The legislation would establish an Energy Department-led “research, development and demonstration program.”
Legislation recently put forth in the House of Representatives aims to advance the Energy Department’s development of a robust infrastructure for what could eventually be a vast network of connected quantum-based computers and technologies.
The Quantum Network Infrastructure Act introduced by co-chairs of the National Labs Caucus Reps. Lee Zeldin, R-N.Y., and Bill Foster, D-Ill., would authorize $100 million to Energy’s Office of Science for fiscal years 2021 through 2025 to form and maintain the effort.
If passed, the bill would amend the National Quantum Initiative Act that President Trump signed in 2018—which lays out a plan to bolster the quantum field, research and associated technology applications—to establish what it deems an Energy Department-led “research, development, and demonstration program to accelerate innovation in quantum network infrastructure.”
Quantum devices and technologies are all part of an emerging field that hones in on happenings at the atomic scale and holds promise to revolutionize science and engineering incorporating computation, communication, precision measurement—and beyond. In a statement, Zeldin noted that such tech “enables us to store significantly more information, faster, more securely and more efficiently, improving our lives and nation with everything from healthcare to national security to the financial sector.” Still, the release notes, infrastructure is needed to really produce and integrate an American-built quantum network (and ultimately, push closer to fully realizing all of the technologies’ full potential).
The program the bill would set up would be formed based on insights the Energy Secretary would gather from officials across a range of other agencies’ and government organizations. Through it, the department would be expected to steer cooperative research with partners in national laboratories, industry, research and academic and research institutions on topics “to facilitate new quantum infrastructure methods and technologies.” Several listed in the legislation involve quantum routers, repeaters and interconnects that permit short range local connections between quantum processors. Further, Energy would be required to engage with the Quantum Economic Development Consortium, known as QED-C, to promote the development of the U.S. quantum supply chain, develop experimental tools and testbeds—and more.
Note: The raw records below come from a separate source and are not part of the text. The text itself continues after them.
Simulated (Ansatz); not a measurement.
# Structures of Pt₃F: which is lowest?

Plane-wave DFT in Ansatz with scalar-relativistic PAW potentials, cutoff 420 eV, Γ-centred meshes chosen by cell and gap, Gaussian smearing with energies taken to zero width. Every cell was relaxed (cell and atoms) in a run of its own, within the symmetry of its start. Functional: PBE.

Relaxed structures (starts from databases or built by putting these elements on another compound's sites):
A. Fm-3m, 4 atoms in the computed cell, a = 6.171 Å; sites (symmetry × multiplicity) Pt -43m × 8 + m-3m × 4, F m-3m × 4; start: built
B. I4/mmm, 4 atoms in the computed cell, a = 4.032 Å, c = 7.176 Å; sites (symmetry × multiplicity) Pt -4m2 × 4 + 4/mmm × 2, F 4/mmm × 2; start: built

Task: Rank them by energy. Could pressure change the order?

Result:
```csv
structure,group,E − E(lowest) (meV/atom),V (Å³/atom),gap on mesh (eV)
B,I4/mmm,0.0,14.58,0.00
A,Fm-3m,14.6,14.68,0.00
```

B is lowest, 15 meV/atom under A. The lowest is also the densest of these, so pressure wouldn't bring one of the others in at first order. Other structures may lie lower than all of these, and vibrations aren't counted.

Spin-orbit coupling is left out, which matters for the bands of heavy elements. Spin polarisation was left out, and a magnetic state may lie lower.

The innovation the act aims to push via the infrastructure is threefold: “to facilitate the advancement of distributed quantum computing systems through the internet and intranet; improve the precision of measurements of scientific phenomena and physical imaging technologies; and develop secure national quantum communications technologies and strategies.”
A four-year research plan spotlighting the pursuit and “basic research needs” would be due to the House Committee on Science, Space, and Technology and the Senate Committee on Energy and Natural Resources.
The work the bill mandates would build on efforts already in-play. In July, senior Energy Department officials unveiled a strategic blueprint to pave the way for a potentially “unhackable” quantum internet over the next 10 years, and Trump’s budget request for 2021 includes $25 million specifically intended for Energy “to support early stage research for a quantum internet.”
Other external researchers have already initiated efforts to create and secure quantum networks. And, as noted in Zeldin’s release on the bill, Brookhaven National Lab in Upton and Stony Brook University—both in his state of New York—have established and are refining an 80-mile quantum network testbed.
“Thanks to investments in our nation’s best and brightest scientists, we’re now closer than ever to a large scale implementation of this technology, and we’re not slowing down now!” Zeldin said.
The bill was referred to the House Committee on Science, Space, and Technology on the day it was introduced.